Silver Street and George Street/Square

Silver Street and George Street/Square

George Street (George's Square)

Looking up George Street as it appeared in the twenties. The last of these properties on the right was demolished just before the 1939-1945 war (including the Halifax Guardian offices near the top right). Shops below the Courier offices were mostly destroyed by a runaway lorry.

When is a street not a square? Or, to put it another way, when is a Square not a Street?

There seems to be a perpetual confusion over whether the road and precinct in the centre of Halifax should be called George Street or George Square. Matters are not helped by the fact that on one side a nameplate pronounces George Square, while on the other side another - a newer one - states that the avenue is George Street. And the addresses of businesses are given either as Square or Street, not always according to which nameplate is at their side.

It is a confusing state of affairs that has a historical explanation, as this week's picture shows. At one time there definitely was both a George Street and a George Square, the latter below the former. The picture, from the 1920's, shows what was George Street, before the properties on the right were demolished, creating the broader thoroughfare we know today. The duel name given to the area is a legacy of it's older, built up days.

It looks as if demolition was already under way when this picture was taken, for there are exposed stones visible on the far right edge. Properties on the left are still recognisable, with the Griffin, now called Griff's(Bow legged with Brass), visible at the top, and the familiar outline of Bull Green glimpsed at the top of the street. Buses depart from George Street today, but in the 1920's, of course, there was a tram stop.

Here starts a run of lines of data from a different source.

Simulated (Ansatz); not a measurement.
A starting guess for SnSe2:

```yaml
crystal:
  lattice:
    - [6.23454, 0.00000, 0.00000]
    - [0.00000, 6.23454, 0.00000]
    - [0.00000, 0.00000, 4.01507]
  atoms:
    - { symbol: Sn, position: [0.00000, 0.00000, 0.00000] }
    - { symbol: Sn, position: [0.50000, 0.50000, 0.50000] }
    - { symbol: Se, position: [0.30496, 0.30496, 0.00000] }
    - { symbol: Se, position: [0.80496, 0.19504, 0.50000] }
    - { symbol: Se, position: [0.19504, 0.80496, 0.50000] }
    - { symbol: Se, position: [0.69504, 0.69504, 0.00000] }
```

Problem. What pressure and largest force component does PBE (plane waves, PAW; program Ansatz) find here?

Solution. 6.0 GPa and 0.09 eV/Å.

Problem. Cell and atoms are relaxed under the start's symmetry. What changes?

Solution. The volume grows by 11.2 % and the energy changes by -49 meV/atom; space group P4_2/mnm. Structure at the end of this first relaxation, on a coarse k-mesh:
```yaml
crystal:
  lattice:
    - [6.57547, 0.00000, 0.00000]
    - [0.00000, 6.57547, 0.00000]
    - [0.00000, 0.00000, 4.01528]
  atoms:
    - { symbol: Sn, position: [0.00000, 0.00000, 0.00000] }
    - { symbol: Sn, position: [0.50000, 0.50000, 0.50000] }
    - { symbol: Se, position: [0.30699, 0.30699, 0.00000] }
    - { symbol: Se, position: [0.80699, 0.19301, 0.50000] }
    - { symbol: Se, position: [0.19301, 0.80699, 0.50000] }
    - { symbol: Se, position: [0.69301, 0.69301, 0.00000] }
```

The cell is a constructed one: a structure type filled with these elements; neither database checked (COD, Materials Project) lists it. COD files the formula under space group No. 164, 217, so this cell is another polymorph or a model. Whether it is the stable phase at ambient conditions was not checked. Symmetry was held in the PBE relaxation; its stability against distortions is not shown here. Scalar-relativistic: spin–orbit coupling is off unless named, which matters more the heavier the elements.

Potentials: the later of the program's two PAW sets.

Evening Courier 'Flashback' article 1992

Silver Street

Silver Street rises up to the left of picture and Argyle Street  rises to the right

A much older view of Silver Street

Silver Street in 1868

Argyle Street

The Sportsman Inn was formerly known as the 'Rose and Crown Inn' and is commonly thought to be the place that Daniel Defoe penned Robinson Crusoe on one of his many visits to the Inn. He visited Halifax many times in the early part of the 18th century, and he wrote a valuable account of the local trade.

Back of the Sportsman which was apparently the front in its early days.